Esther is a young maiden on the cusp of womanhood, about to be betrothed, but she casts her eye on another fictionalized version of a real person: Joseph, a swashbuckling Israelite who later changes his name to Josephus Flavius, the complicated Jew who later wrote the history of the great Jewish revolt against the Romans.
There is also a Roman freeman named Tiberius, named in the real tombstone, who is friends with Esther’s father and who plays a central role in Esther’s life.
“I felt like Esther, Tiberius and Josephus were the people I wanted to tell the story, as eyewitnesses who survived the destruction of Jerusalem. I thought seeing it through their eyes would make it come alive,” said Kaufmann. “Jerusalem was a small place back then. They would’ve known each other.”
The book offers a stab at answering Kaufmann’s initial question, how Esther wound up in southern Italy, but to reveal any more would be a spoiler.
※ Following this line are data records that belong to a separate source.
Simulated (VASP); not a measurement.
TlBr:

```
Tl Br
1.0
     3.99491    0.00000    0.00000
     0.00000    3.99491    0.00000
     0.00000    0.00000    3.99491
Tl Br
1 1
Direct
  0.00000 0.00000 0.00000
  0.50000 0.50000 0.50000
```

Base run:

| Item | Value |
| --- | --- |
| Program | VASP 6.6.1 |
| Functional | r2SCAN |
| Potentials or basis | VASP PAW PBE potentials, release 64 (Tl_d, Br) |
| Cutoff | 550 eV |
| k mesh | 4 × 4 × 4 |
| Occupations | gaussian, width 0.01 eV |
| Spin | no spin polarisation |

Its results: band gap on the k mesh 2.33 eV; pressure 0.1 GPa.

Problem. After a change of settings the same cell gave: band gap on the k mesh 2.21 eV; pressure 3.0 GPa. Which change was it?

The depths of Kaufmann’s research is apparent in the 374-page book, which brings ancient Jerusalem alive for the reader. She spent hours speaking to professors and archaeologists, reading dissertations and conference proceedings and “totally went overboard on research that was a labor of love,” said Kaufmann, who worked closely with Tel Aviv University historian Jonathan Price throughout the project. “I felt this obligation to get this right. These were real people with real lives.”
There’s a level of detail in “Rebel Daughter” that is apparent to anyone who’s ever spent time in Jerusalem’s Old City or City of David, the controversial archaeological site in the Arab neighborhood of Silwan, just outside the Old City gates.
As the fictional Esther makes her way to the market, goes with her father into the Temple, or walks into the forest to gather the herbs needed for her mother’s facial creams, readers familiar with the ancient city can easily imagine her surroundings.
Kaufmann didn’t intend “Rebel Daughter” as a young adult novel, but as Esther’s coming of age component became apparent, she switched gears in her writing, developing the story of the young woman approaching adulthood during a difficult period and finding herself in spite of challenges.
“I still think about how many parallels there are with our world today,” said Kaufmann. “The characters struggle for survival and love as they’re caught in war zones, which is so relevant today.”
Kaufmann, an American-Israeli who grew up in Charleston, South Carolina, married an Israeli and raised four children in the suburban town of Raanana, found that the research shook some of her assumptions about ancient Jerusalem.
“It’s not a light rom-com,” said Kaufmann, who is already working on her next book, about Jewish sisters growing up in Charleston, based on her own family history. “This was a period with genocide and slavery and torture, with animal sacrifices. It was a very violent time and I wanted to be historically accurate but without gratuitous violence.”
A fan of historical novels, Kaufmann wanted this book to ring true, despite being a work of fiction.
“I realize now that because I was working with historians, I felt that I better get it right, but they weren’t my end reader,” she said. “I may have overshot it for fiction, but it was fun.”